6. How does a defense from prevent itself from getting shredded by the same athletic quarterback for the second consecutive season? By moving the ball on offense and not allowing said quarterback to take field. Unfortunately, the Texas offense failed to do that against BYU. Injuries and suspensions left the Longhorns with five career starts along the line entering Saturday's game, and Tyrone Swoopes was making his first start at quarterback. Not surprisingly, the Longhorns struggled to move the ball. Before the 13-play, 75-yard drive that resulted in the Longhorns’ only score and cut the deficit to 34-7 in the third quarter, Texas had gained 2.8 yards a play. The Longhorns’ defense actually played better than it did last season in Provo. It limited BYU to six first-half points and would have held up longer if not for the Texas offense’s inability to hang onto the ball. This scenario looks quite similar to Florida’s in 2013, when offensive ineptitude eventually drained the life out of what should have been a pretty good defense. Maybe Swoopes and the linemen just need experience. But if Saturday is a harbinger of things to come, the situation in Austin could get worse before it gets better.

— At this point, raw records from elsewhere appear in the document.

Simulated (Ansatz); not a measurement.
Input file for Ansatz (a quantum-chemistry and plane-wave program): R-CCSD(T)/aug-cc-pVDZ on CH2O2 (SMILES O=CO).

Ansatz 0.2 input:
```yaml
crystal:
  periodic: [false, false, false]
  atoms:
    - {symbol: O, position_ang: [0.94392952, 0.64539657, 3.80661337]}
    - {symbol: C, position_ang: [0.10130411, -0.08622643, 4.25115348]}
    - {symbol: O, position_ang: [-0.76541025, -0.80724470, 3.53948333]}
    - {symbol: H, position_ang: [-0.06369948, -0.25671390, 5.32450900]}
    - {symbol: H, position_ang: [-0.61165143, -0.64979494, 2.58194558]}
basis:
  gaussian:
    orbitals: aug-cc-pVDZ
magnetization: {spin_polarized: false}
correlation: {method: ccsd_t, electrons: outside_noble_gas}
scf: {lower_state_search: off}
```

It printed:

7. Speaking of Florida, the Gators won for the first time since beating Arkansas on Oct. 5, 2013. A 65-0 win over Eastern Michigan doesn’t answer many questions, but Kurt Roper’s offense did look far more competent on Saturday than the one that bumbled its way to a loss against Georgia Southern last November. It wasn’t all good news, though. Jake McGee, the graduate transfer from Virginia whom Roper had hoped would fill a void at tight end, broke his leg and is out for the year.
8. The Big 12 suspended replay official Mike Angelis and a replay communicator for one game each after director of officials Walt Anderson determined that play should have been stopped to review Kansas State receiver Tyler Lockett’s catch near the goal line toward the end of the first half of the Wildcats’ 32-28 win at Iowa State. Lockett hit the pylon while catching the ball. The pylon is considered out of bounds in college football. Kansas State hurried to the line of scrimmage and ran a one-yard quarterback sneak for a touchdown with 26 seconds left in the half. Anderson said in a statement that while video of Lockett's catch was inconclusive, the replay official should have buzzed the referee to stop game action so the catch could be reviewed.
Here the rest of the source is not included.